As reported Thursday by David Leonhardt in The Upshot, a recent study shows a North-South divide in America when it comes to two-parent households. The study, from University of Virginia sociologist W. Bradford Wilcox and psychologist Nicholas Zill, recognizes that while divorce and marriage rates have recently declined, single parenthood rates have surged upward. While they conclude that conservative states in general have more stable family structures, the map from their study clearly shows a concentration of states with the lowest parentage of two-parent households to be in the Southeast.
What this means for the children raised in these environments is up for debate. Leonhardt points to research that claims children of two-parent households end up better off economically. Other studies show that place matters just as much—if not more—in determining bright economic futures. From The Upshot’s map (above), though, we can see that the southern states with the lowest rate of two-parent households are the same as those with the worst quality of living.
The conservative American Legislative Exchange Council lists all of the states with the lowest rate of two-parent families (except Georgia) among its worst for education performance. Most of these states also ranked at the bottom of Education Week’s Quality Counts rankings as well. Ditto for health care system rankings, as compiled by the Commonwealth Fund and the United Health Foundation.
Some may attempt to connect the low rates of two-parent families in these states to the large African-American populations in them. Nope. As seen in Kids Count maps from The Annie E. Casey Foundation, there’s less of a divide between southern and northern states when it comes to the percentage of African-American children in single-family homes. The states with the largest percentages of black children in single-parent homes are in the north.
Meanwhile, the states with the highest percentage of white children in single-parent families are mostly in the south.

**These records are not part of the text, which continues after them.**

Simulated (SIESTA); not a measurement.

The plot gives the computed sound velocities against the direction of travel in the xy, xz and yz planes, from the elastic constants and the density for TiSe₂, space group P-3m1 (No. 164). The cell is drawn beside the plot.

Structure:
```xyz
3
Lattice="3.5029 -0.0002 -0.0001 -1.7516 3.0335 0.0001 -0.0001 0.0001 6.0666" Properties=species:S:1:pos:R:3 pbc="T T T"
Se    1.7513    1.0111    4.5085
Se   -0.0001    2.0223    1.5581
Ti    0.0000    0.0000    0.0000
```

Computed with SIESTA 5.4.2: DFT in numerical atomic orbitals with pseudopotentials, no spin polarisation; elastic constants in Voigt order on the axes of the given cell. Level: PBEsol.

The data used in Wilcox’s and Zill’s research does not include adopted children or children living with same-sex parents. But there are likely fewer same-sex parent families in the south, given those states do not allow gay marriage and that Mississippi and Louisiana forbid LGBTQ couples from jointly adopting children.
It could be that children’s future prospects have less to do with how many parents are in the home and much more to do with the policies governing the states they live in. Knowing all of the above information, that’s going to be a tough talking point for presidential candidates who hail from these states.